THE Supreme Court has affirmed the ruling issued by the Court of Appeals (CA) compelling a copra exporting firm to pay Banco de Oro (BDO) Unibank Inc., the amount of at least P1 billion representing its unpaid loan obligations obtained more than five decades ago.
In a two-page resolution dated November 11, the SC’s Third Division affirmed with modification the CA’s decision issued on November 22, 2018. That CA decision upheld the ruling issued by the Regional Trial Court of Makati City on January 25, 2017. The Makati RTC ordered International Copra Export Corp. (ICEC), Interco Manufacturing Corp. (Interco) and affiliated security companies owned by the Luy family to pay BDO the total amount of P833,589,999.41.

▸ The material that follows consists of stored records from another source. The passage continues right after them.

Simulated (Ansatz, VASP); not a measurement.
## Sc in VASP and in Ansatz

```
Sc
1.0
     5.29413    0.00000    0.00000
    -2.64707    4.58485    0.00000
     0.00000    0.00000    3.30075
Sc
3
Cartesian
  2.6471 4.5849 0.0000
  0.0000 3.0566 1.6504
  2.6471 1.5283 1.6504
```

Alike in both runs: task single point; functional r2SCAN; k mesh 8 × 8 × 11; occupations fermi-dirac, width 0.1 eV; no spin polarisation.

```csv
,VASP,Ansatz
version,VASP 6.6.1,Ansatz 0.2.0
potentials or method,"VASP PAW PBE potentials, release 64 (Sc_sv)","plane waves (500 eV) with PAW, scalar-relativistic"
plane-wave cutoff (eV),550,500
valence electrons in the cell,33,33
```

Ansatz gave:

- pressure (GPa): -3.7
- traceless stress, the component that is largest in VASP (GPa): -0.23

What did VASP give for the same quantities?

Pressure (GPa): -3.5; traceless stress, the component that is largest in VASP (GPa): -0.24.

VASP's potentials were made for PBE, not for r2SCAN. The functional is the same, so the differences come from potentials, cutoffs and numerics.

However, the Court imposed a 6-percent interest per annum from the finality of the decision until fully paid instead of the 10 percent previously imposed by the Makati RTC.
The SC also increased the attorney’s fees awarded to BDO from P25 million to P41.67 million.
“Acting on the petition for review on certiorari assailing the decision and resolution, dated November 22, 2018, and July 3, 2019, respectively, of the Court of Appeals, the court resolves to deny the petition for failure to show any reversible error in the challenged decision and resolution as to warrant the exercise by this court of its discretionary appellate jurisdiction,” the SC resolution read.
Based on the record, BDO’s predecessor-in-interest, Philippine Commercial International Bank which later on became Equitable PCI Bank (EPCI), have been extending loan and credit facilities to ICEC and Interco.
On account of the good standing of the two companies, the loans were consistently renewed without any collateral.
Between 1995 to 2007, surety agreement and deed of suretyship were executed between the bank and the Luys.
In June 2006, the parties negotiated the collaterization of ICEC and Interco’s loans due to the drastic drop of their export volumes.
EPCI proposed that a portion of the total obligation be secured by a real-estate mortgage over the LKG Tower, a building in Makati City owned by ICEC Land. The companies rejected the proposal.
On account of defendants-appellants’ refusal to collateralize their loan, EPCI offered them two options. One option is torenew the P900-million loan on a clean slate but subject to a P25-million quarterly amortization beginning November 2006. The second option was to amortize the outstanding obligation of P255 million for five years beginning January 2007 through five annual payments of P51 million.
Both options are nevertheless subject to a condition that all the creditors of defendant-appellants shall remain on pari passu.
Under said arrangement, their creditors would be treated on equal footing with respect to the uniform absence of collaterals. And, should they provide collaterals to any of their creditors, excluding the real-estate mortgage with the Bank of the Philippine Islands, or if any of their creditors enjoy preferential terms over that of EPCI, these circumstances shall be considered as events of default.
By reason of the pari passu agreement, BDO extended the maturity date of defendants-appellants’ loans and even extended credit facilities in various dates in November and December 2008, and January and February 2009, as evidenced by promissory notes.
However, BDO discovered that contrary to their representations, ICEC and Interco had been mortgaging and disposing their properties to secure their indebtedness to other creditors.
It clamed that ICEC mortgaged units of the LKG Tower to Allied Banking Corp. as a security for its loan.
Additionally, the bank found out that the maturity dates of the promissory notes have lapsed without the obligation being settled by the copra exporters.
This prompted BDO to seek redress from the court through a complaint for sum of money with application for preliminary attachment.
In upholding the ruling of the trial court, the CA did not give weight to the claim of the companies that there was actually no pari passu agreement between them and BDO due to lack of written agreement between the parties.
“In this case, the absence of any written conformity of defendants-appellants to the pari passu agreement is not fatal to plaintiff-appellee’s case,” the CA ruled. “The latter only needed to show by a preponderance of evidence that there was indeed an oral representation on the part of the former, which the bank did.”
“Conspicuously, the evidence submitted by plaintiff-appellee weigh more than defendants-appellants’ bare denials. Other than denial, no other evidence was submitted by defendants-appellants to prove its defense. As aptly pronounced by the RTC, their plain denial that there was no pari passui representation deserves no weight and cannot overcome the straightforward, unequivocal and categorical declaration of plaintiff-appellee’s witnesses,” it added.